Former Malaysian leader Mahathir Mohamad, joining anti-government protesters for a second day on Sunday, called for a "people's power" movement to topple Prime Minister Najib Razak over a financial scandal.
"The only way for the people to get back to the old system is for them to remove this prime minister," said Mahathir, a deeply respected 90-year-old who was once Najib's patron and is now his fiercest critic.
"And to remove him, the people must show people's power. The people as a whole do not want this kind of corrupt leader," he told media before heading to the rally, whose numbers police estimated at 25,000 on Sunday afternoon.
The protest has brought into the streets a political crisis triggered by reports of a mysterious transfer worth more than $600 million into an account under Najib's name.
Najib, who denies wrongdoing, has weathered the storm and analysts say the protest is unlikely to inspire broad public support for him to quit because it lacks a strong leader.
These protests, unlike the 2012 rally, also lack the support of a party identified with the Malay majority: most protesters were from the minority ethnic Chinese and Indian communities.
However, Mahathir— the country's longest-serving leader—was a leader of the ruling United Malays National Organisation (UMNO), which represents Malays.
UMNO Vice-President Hishammuddin Hussein said that by turning up unexpectedly at the anti-government rally on Saturday, Mahathir had "crossed over the line."

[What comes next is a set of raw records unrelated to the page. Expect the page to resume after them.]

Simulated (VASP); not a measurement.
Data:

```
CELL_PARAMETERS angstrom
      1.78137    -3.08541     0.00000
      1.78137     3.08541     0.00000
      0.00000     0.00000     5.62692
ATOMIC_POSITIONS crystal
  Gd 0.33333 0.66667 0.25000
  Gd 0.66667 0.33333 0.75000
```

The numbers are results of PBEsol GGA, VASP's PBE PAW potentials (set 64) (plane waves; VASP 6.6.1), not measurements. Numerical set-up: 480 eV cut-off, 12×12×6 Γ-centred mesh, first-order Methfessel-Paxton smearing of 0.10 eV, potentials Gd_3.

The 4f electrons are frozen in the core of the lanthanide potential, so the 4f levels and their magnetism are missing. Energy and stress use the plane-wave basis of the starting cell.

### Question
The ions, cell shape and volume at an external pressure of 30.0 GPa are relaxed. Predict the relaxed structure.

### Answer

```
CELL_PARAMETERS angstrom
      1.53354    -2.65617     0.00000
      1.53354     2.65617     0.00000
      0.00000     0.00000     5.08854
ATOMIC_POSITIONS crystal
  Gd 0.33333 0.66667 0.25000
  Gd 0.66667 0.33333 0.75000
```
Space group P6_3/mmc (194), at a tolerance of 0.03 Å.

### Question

Another UMNO leader said a million government supporters would stage a "red shirts" rally on Oct. 10 that would trump the protests of the past two days.
"This shows the solidarity of Malaysians, that Najib still has the majority support," Jamal Yunos told Reuters.
Mahathir's siding with protesters sits oddly with the often-authoritarian style of his own 22-year rule until 2003, during which Malaysia became a powerhouse of economic development but also won a reputation for cronyism and dubious "mega-projects".